An F/A-18 taking off of an US Navy aircraft carrier. Credit: US Navy. Boeing has secured a new $427m deal to deliver and manage consumable material for the maintenance of the US Navy and US Marine Corps’ (USMC) F/A-18 depot.
The sole-source contract has been awarded by the Defense Logistics Agency (DLA) and will continue for a period of five years.
It also features an option for five additional years.
The latest agreement is an extension of the DLA / Boeing Captains of Industry programme and the represents the initiative’s first depot contract supporting the US Navy and USMC.
The deal increases the total value of the programme to approximately $3.2bn.
Boeing will be responsible for delivering consumable materials to support the structural repair and upgrade of existing F/A-18 Hornet combat jets under the arrangement.
Work under the contract is slated to be conducted at five US Navy and USMC depots, as well as the Boeing Cecil Field Site in Jacksonville, Florida.
Boeing field service representatives will be co-located at the sites to provide technical support and expertise during the project.

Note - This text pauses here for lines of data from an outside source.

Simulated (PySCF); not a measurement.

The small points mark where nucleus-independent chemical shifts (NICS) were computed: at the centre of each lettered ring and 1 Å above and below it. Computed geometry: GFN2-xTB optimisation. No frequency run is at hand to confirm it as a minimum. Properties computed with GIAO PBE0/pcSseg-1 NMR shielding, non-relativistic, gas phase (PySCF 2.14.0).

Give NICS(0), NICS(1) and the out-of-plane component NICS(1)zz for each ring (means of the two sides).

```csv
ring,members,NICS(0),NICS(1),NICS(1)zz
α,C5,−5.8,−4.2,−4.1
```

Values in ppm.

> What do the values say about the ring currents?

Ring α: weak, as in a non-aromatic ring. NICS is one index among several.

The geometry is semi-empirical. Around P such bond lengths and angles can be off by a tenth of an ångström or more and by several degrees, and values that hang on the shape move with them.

Boeing Global Supply Chain Services director Rick Robinson said: “Through this contract, we will improve material availability and resolve technical issues quickly to alleviate long lead-times on parts, helping our customers to reduce cycle times on aircraft maintenance.
“We are proud to work with the DLA, US Navy and US Marine Corps to keep legacy Hornets ready for critical missions.”
The two current repair programmes for the F/A-18 A-D Hornets are known as Planned Maintenance Interval – 1 (PMI-1) and the High Flight Hour (HFH).
PMI-1 involves a comprehensive range of aircraft inspections, repairs and reworking activities, while HFH covers a series of inspections and modifications that will be conducted on the jets in order to extend their operational lifespan from 6,000 hours to 10,000 hours.